Lowell Observatory – Flagstaff Arizona
Lowell Observatory was established by astronomer Percival Lowell just west of downtown Flagstaff in 1894, making it one of the nation’s oldest observatories. Its discoveries include the dwarf planet Pluto by Clyde Tombaugh in 1930, the three largest known stars, and the science of determining the age of a star, plus the co-discovery of Uranus in 1977.
The observatory’s 24-inch Alvan Clark Telescope debuted in 1896 after being built in Boston at a cost of $20,000 and shipped to Flagstaff by train. Lowell chose Flagstaff as the site for the observatory, then the only significant scientific site in the Southwest, because of the altitude and clear night skies. Lowell’s early research was focused on finding canals that he believed were on Mars.

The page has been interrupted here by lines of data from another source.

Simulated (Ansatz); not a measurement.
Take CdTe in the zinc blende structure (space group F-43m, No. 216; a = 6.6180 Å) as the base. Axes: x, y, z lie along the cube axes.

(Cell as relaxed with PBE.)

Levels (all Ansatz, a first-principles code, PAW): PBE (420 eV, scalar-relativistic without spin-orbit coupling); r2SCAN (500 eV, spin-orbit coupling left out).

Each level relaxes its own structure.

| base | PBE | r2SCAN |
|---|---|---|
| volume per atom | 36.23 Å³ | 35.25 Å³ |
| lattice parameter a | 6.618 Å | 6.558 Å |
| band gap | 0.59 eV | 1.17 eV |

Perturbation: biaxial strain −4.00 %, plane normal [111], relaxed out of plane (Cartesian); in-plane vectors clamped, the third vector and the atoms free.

The original observatory is made of wood and is a national historic site. It is still in use today by visitors taking nighttime tours of the facility, which are available by reservation only and may be cancelled by thunderstorms during the summer months. The observatory also offers daytime tours, exhibits that include the original plates from the Pluto discovery, and multimedia shows in visitors center.
Pluto was spotted by Tombaugh using the 13-inch Pluto Discovery Telescope located nearby on Mars Hill. The Lowell Observatory also operates four research telescopes on Anderson Mesa, which is 12 miles southeast of Flagstaff, and is building the 4.2-meter Discovery Channel Telescope for a 2011 launch.